The intention of the teacher must be pure, his heart independent, his spirit attracted, his thought at peace, his resolution firm, his magnanimity exalted and in the love of God a shining torch.… Consequently, a number of souls may arise … and hasten to all parts of the world, especially from America to Europe, Africa, Asia ….

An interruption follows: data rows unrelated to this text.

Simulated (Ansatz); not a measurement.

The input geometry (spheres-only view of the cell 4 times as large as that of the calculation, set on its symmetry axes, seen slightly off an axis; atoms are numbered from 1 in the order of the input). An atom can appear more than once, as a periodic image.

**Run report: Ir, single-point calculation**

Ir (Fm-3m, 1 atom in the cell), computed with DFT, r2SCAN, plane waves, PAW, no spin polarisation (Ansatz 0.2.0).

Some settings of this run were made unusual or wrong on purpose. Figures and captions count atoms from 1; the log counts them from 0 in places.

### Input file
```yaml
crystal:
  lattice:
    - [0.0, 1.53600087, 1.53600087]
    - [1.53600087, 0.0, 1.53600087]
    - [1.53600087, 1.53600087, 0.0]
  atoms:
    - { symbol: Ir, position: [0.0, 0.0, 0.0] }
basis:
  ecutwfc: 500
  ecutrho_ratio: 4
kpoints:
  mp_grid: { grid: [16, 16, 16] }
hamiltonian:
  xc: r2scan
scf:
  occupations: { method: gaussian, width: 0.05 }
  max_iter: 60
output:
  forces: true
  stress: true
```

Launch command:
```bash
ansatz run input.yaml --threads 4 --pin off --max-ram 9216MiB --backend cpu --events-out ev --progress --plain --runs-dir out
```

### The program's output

(and also offers a prayer that begins)
O God, my God! Thou seest how black darkness is enshrouding all regions, how all countries are burning with the flame of dissension, and the fire of war and carnage is blazing throughout the East and the West. Blood is flowing, corpses bestrew the ground, and severed heads are fallen on the dust of the battlefield.

O Lord! Have pity…[1]

The first specific mention of "Urundi" was from a telegram of Shoghi Effendi in May 1953, while he was head of the religion, in which he is suggesting the expanding community of the Bahá'í Faith in Uganda and other areas look at sending pioneers to neighboring areas like Burundi during the campaign called the Ten Year Crusade[2] during the period when Burundi was part of Ruanda-Urundi.

Beginnings[edit]

The first Bahá'í to travel through the region may have been Marthe Molitor c. 1947 after joining the religion in Belgium.[10] The first settlers of the religion arrived in the region by June[3] when Mary and Reginald (Rex) Collison of the United States and Dunduzu Chisiza, a young Bahá'í from Malawi (then Nyasaland), arrived in Ruanda-Urundi thus earning the title Knights of Bahá'u'lláh.[6] The first local Bahá'í in Rwanda was Selemani Bin Kimbulu.[6][11] The Collison's had moved from Uganda[3] and struggled with the limitation of being English-speakers in a country dominated by French.[12][13] By 1956–57 there were some 30 Bahá'ís both native and pioneering noted in the region[14] and the area was organized under a regional national assembly of the Bahá’ís of Central and East Africa[10] to which delegates were sent from Burundi.[15] The first Bahá'í Local Spiritual Assembly of the Baha'is of Usumbura (later renamed Bujumbura), formed on April 21, 1957.[16] Native Bahá'ís, about 20 in number,[6] maintained the assembly status through 1959 and were aided then to acquire a registration with local government and a local center for community activities.[17] Molisso Michel traveled through the region from Congo and was asked to speak to a significant audience in addition to a small tour of villages.[18] In 1960 there are notes of many conversions.[19]

Growth[edit]

Wide-scale growth in the religion across Sub-Saharan Africa was observed to begin in the 1950s and extend in the 1960s.[20] In Burundi-Ruanda by 1963 there were three Bahá'í Local Spiritual Assemblies.[4] In these early days converts were among the nearby Congolese who had become Bahá'ís in Rwanda and Burundi who moved back to their home provinces.[21] In 1966, Dr. and Mrs. Ta'eed of Iran arrived, along with Jackton Kayemba of Kenya, though Kayemba returned to Kenya in 1971.[22]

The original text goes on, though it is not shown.